Eve Mann arrives in Ideal, Georgia, in 1972 looking for answers about the mother who died giving her life. A mother named Mercy. A mother who for all of Eve’s twenty-two years has been a mystery and a quest. Eve’s search for her mother, and the father she never knew, is a mission to discover her identity, her name, her people, and her home.

Eve’s questions and longing launch a multigenerational story that sprawls back to the turn of the twentieth century, settles into the soil of the South, the blood and souls of Black folk making love and life and fleeing in a Great Migration into the savage embrace of the North.

Eve is a young woman coming of age in Chicago against the backdrop of the twin fires and fury of the civil rights and Black Power movements—a time when everything and everyone, it seems, longs to be made anew.

At the core of this story are the various meanings of love—how we love and, most of all, whom we love. everyman is peopled by rebellious Black women straining against the yoke of convention and designated identities, explorers announcing their determination to be and to be free. There is Nelle, Eve’s best friend and heart, who claims her right both to love women and to always love Eve as a sister and friend.
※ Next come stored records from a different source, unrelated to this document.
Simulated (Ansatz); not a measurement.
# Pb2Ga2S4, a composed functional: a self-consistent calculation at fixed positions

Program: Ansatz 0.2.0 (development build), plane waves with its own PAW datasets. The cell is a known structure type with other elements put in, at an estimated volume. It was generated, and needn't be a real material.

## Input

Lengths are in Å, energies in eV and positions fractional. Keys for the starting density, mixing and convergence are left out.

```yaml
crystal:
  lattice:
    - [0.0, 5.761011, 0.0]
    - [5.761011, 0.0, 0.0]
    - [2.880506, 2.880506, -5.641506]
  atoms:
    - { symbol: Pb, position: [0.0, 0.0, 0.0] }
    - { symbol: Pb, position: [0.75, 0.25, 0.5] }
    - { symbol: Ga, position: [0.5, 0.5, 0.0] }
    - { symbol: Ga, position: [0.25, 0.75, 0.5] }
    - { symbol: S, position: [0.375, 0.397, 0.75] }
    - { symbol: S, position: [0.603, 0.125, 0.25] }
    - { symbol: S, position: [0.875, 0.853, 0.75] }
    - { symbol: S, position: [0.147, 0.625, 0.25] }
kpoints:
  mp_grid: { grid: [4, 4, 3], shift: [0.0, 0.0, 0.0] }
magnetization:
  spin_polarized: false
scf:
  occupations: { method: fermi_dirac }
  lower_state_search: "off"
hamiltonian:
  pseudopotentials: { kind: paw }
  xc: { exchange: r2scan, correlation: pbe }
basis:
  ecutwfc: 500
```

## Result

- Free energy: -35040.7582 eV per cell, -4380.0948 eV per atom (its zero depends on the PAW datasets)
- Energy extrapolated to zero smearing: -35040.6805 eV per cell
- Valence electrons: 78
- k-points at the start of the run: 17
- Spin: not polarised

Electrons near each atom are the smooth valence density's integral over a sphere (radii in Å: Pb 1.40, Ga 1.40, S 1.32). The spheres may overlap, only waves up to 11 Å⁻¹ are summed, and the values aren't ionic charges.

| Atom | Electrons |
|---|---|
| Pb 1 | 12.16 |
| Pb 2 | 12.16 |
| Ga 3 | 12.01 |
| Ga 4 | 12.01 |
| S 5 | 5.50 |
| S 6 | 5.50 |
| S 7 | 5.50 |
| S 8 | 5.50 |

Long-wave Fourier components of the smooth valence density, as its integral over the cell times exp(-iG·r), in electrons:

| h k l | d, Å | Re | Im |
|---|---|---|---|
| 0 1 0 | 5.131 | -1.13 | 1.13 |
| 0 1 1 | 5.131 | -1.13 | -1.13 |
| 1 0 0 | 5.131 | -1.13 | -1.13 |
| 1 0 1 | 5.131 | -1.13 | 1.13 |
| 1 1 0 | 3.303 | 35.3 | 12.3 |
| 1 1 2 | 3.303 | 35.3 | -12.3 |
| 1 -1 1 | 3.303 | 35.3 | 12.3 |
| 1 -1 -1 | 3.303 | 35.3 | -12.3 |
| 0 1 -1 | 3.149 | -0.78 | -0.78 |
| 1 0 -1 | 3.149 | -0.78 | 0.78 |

Brother Lee Roy, professor and mentor, gives Eve the tools for her genealogical search while turning away from his own bitter harvest of family secrets. Mama Ann, the aunt who has raised Eve and knows everything about Mercy, offers Eve a silence that she defines as protection and care. But it is James and Geneva, two strangers whom Eve meets in Ideal, who plumb the depths of their own hurt and reconciliations to finally give Eve the gift of her past, a reimagined present, and finally, her name.

Critics Review

  • “In this lilting and lyrical epic, readers follow the meandering ancestry of twenty-two-year-old Every Mann, known as Eve, as she searches for answers and meaning in her genealogy…everyman is a gorgeous, multigenerational examination of the Great Migration and the ripple effects of mysteries that were left in its wake for the descendants of those who sought ‘the warmth of other suns.’”

    Booklist
  • “History owns every page of this beautifully intimate novel, residing as willfully as the fictional world Conner creates. With writing that is both smart and unapologetically edifying, Conner depicts a human experience with totality that is strikingly small, made so by the binds that tie us in our infinite search for understanding. A powerful read.”

    Edward A. Farmer, author of Pale: A Novel
  • “Conner’s inviting debut unearths a young Black woman’s family history…Conner weaves plenty of details of African American history throughout, such as the founding of the Tuskegee Institute and Martin Luther King Jr.’s alliance with a Chicago street gang, seamlessly connecting these events to the characters’ lives. Overall, this wonderfully evokes a sense of place, and a palpable curiosity about the past.”

    Publishers Weekly
  • “everyman by M Shelly Conner is a mural, a bold and colorful exploration of personal and communal history. At its core, the work is a bountiful examination of Black life before and after the Great Migration, deeply researched and carefully rendered, the narratives inform and intersect, challenge and comfort; fueled by intellectual inquiry and steeped in history, this book is personal and political, an unapologetic engagement of the heart and the mind. With this novel, Conner invites us to explore the stories we tell ourselves about who we are, where we came from, and how we define home.”

    Sheree L. Greer, author of A Return to Arms
  • “Boomers, Gen Jones, Millennials, Gen X, Gen Y, and beyond have much to learn from Dr. Conner, and the stories are telling and compelling as each character’s thread creates the tapestry that Eve is seeking to create. She weaves words, actions, recollections, and even though a picture is forming, it will always be gloriously incomplete. Summer, fall, winter—any season is perfect for this book. Get two today—one to keep and one to share. The loaner will never return.”

    Out in Jersey
  • everyman is the rare twenty-first-century novel that feels like Morrison and Walker guided the hand of the characters, and the writer, calling it home. M Shelly Conner writes as if all of our lives depend on her art. After reading everyman, I’m convinced she’s right.”